It is no secret that this time of year is better known as “graduation season.” In the past month alone, I have already attended five graduation ceremonies. My favorite one thus far was one for a special college retention program. It was my favorite because the staff decided to go with the theme from Dr. Seuss’s popular graduation gift book Oh, The Places You’ll Go, which happens to be one of my personal favorites as well. The key note speaker for this particular graduation pointed out quite appropriately that the good majority of the middle section of Dr. Seuss’s book talks about slumps and bumps in the road – on our journey. He pointed this out to the graduating students because, in his words, he believed that Dr. Seuss wanted to season our optimism and youthful eagerness to pave our own path with the realities of life that not every situation would be a bed of roses. I am glad, however, that Dr. Seuss’s book ends on the note that if we stay the course, stay true to our goal, and keep connected with people who help us to succeed – to pay it forward – then we WILL certainly be triumphant.

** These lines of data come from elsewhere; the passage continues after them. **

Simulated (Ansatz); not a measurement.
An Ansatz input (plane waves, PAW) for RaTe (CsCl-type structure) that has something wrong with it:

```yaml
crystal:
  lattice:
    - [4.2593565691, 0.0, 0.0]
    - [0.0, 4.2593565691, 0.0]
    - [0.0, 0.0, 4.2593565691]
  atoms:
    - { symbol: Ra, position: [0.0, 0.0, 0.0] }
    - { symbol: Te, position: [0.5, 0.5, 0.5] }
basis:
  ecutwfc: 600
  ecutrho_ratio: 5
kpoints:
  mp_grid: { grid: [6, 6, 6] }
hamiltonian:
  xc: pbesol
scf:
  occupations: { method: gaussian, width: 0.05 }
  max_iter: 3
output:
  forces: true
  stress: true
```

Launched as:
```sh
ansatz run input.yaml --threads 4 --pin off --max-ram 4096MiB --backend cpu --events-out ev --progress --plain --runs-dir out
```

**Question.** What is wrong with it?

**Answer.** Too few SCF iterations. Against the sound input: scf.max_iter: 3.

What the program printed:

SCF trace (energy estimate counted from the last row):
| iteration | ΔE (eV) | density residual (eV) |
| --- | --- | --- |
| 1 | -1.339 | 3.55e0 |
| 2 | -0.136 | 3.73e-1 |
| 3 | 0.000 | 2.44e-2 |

In my book, The Last Prophet, Uriel’s Light (Book Four) (due late 2015), the main characters have hit such slumps in the road by way of ill health, loss of career and reputation, and bad decisions all around. These situations, heartbreaking as they may be, are a part of life. Such things in life are part of the journey, and I’ve often heard it said that life is a journey and NOT a destination. That being said, slumps and bumps in the road, as Dr. Seuss calls them, will happen. The difference between those who stay in the “waiting place” and the “doers” is the attitude they take and the actions they commit to change their situation. Yes, the waiting place can feel like a sort of Limbo, and sometimes doers can easily slip into that place of unknowing. The difference, again, is what we choose to do while we wait. Perhaps in that choice alone, we discover we are no longer waiting, but paving an alternate route to that “place” we are going – wherever that may be.
At the last graduation I attended this afternoon, I wished the graduates something that earned me a few raised eyebrows. I wished each of them “enough” along their journey. When I explained my meaning, it made better sense to the high school students I addressed. This was my wish for them:
I wish you enough rain in your life, so that you will always appreciate the warmth of the sun and the lifesong of nature.
I wish you enough struggles, so that you will always look back and remember the happier and easier times in life and never take them for granted.
I wish you enough heartbreak, so that you will love, care for, and make time for the ones who DO love you.
I wish you enough failure, so that you remain humble and grateful for the successes when they come your way.